Might AI alignment research lead to outcomes worse than extinction?

3 min read

Suggest changes in Google Docs

AI alignment is mostly oriented towards avoiding existential risks, but there is also a risk that an unaligned AGI might produce scenarios that lead to s-risks. However, some have theorized that attempting to align an AI could be the cause of s-risks.

S-risks are unlikely if everyone is dead¹, as might happen in a situation where an unaligned AGI is deployed or in a host of other extinction scenarios related to AI. In contrast to a nuclear apocalypse where the worst possible outcome is that we all die, powerful AI might be a source of s-risk in and of itself.

On the one hand, AGI could be the source of the s-risk through e.g. AI-enabled totalitarianism. One could imagine a malevolent human or AI could enslave humanity and torture humans, as is explored in the science-fiction story I Have No Mouth, and I Must Scream.

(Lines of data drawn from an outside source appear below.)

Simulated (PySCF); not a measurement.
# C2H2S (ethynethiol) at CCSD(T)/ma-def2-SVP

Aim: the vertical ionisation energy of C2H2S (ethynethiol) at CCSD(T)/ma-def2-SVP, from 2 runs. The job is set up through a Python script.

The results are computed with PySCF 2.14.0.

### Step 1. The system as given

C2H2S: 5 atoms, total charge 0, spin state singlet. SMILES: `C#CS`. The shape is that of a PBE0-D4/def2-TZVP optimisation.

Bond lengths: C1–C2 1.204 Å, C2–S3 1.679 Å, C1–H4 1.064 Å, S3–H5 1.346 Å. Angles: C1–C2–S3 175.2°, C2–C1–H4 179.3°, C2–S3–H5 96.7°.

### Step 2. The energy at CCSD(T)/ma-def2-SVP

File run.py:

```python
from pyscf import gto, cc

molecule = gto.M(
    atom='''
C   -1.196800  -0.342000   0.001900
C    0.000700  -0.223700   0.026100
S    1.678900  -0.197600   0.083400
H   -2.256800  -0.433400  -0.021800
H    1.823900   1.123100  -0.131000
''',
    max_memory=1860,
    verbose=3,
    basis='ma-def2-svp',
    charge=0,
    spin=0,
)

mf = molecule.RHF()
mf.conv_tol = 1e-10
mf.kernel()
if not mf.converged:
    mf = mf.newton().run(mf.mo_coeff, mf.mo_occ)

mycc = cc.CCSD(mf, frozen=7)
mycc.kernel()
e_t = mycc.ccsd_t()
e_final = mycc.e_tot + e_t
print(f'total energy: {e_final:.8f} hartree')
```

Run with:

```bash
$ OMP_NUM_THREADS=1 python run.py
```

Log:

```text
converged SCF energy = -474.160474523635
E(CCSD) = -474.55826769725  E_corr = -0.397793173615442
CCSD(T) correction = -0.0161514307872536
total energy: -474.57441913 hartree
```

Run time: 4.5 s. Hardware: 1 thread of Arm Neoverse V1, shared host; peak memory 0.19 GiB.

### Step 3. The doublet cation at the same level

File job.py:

On the other hand, Yudkowsky has theorized that if we were to attempt to give a powerful AI a good specification of human values V, then a bug in the programming might lead it to optimize for -V instead², which would constitute the opposite of human values. Under this interpretation, specifying a maximally desirable outcome makes it marginally more likely that a maximally undesirable outcome would happen. This idea also appears in the Waluigi effect.

Finally, one could imagine that in the process of figuring out the best way to achieve an objective related to human values, an aligned AGI might simulate entire populations to see how they react to certain situations. If these simulations are detailed enough, then the simulations might hold qualia (suffering subroutines), and any simulation that would make them suffer might constitute an s-risk.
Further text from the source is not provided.